Theme and Variations: Garden of Love

7:00 AM

Theme and Variations

Relating Music and Art
Curated by Becky Reilly

Peter Paul Rubens, Garden of Love, 1634



Peter Paul Rubens's recreation of Titian's eponymous painting embodies the court of King Louis XIV, the Sun King.  Settled in an elaborate new palace at Versailles, the king kept a lively court and ruled for longer than almost any other European monarch - more than 72 years.  The art of the time reflected this opulence, with painstaking detail and embellishment added to every aspect.  The Catholic Church encouraged the style as a means of emotional participation, inspiring Counter-Reformation sentiment.  Garden of Love emphasizes color, movement, and sensuality, a microcosm for the Baroque period.  Jean-Baptiste Lully's music reflects the same social movement and changing musical techniques.

A Flemish painter born in Germany, Peter Paul Rubens's art represents the dichotomy of the time.  Born into a Protestant family but raised as a Catholic, he created many religious paintings to fuel the Counter-Reformation.  But this updated study of Titian reflects the pacification and peaceful indulgence of the aristocracy.  The garden of love, interspersed with cherubs, represents fertility and wedded bliss, and he painted it to celebrate his marriage.  Two doves fly in the upper left corner opposite a creeping dog in the lower right, symbols of love and fidelity.  Everything from the carefully-constructed and manicured trees to the courtiers' rippling clothing indicates the prosperity of their little world, rich in the arts and far from poverty and continental war.

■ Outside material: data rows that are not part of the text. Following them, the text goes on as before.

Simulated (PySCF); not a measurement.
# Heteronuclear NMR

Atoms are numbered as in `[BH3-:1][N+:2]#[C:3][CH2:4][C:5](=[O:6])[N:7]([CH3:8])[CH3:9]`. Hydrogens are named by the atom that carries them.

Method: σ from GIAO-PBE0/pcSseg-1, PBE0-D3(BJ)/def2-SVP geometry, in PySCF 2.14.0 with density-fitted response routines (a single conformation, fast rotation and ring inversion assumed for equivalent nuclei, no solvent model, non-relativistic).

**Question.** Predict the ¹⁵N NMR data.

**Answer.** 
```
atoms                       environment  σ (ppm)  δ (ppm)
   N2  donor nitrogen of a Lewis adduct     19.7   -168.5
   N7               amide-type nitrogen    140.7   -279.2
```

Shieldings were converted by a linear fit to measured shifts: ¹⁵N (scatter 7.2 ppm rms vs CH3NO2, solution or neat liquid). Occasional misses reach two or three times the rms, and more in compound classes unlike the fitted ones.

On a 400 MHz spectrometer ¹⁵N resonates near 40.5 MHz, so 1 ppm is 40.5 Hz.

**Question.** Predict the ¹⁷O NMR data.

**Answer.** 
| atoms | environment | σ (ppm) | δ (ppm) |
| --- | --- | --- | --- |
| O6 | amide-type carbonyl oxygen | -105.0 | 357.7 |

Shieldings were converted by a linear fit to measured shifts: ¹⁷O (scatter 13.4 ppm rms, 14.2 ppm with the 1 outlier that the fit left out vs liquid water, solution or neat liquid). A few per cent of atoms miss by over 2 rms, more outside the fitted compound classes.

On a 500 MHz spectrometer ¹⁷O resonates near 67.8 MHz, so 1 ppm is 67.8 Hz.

Music in the Baroque period underwent an astounding transition.  The first permanent orchestra in Europe, the Vingt-quatre Violons, appeared at Louis XIV's court, showing the increasing popularity of bow-using string instruments.  Jean-Baptiste Lully was one of the company's players by age seventeen and was entrusted to compose music for Molière's comédie-ballets, part of the first wave of French opera.  He joins several stately movements, updating medieval rhythms to contain new strings, bells, and fast waltz sections.  The entire collection in the video above lasts for over an hour, but the first three pieces (separated onscreen by numbers) should be enough to hear the rich depth of the sounds of Versailles.

Editor's Note: Over the summer, the site will host student-curated exhibits. They will run for seven posts, and then move onto the next exhibit. This was the course's final project.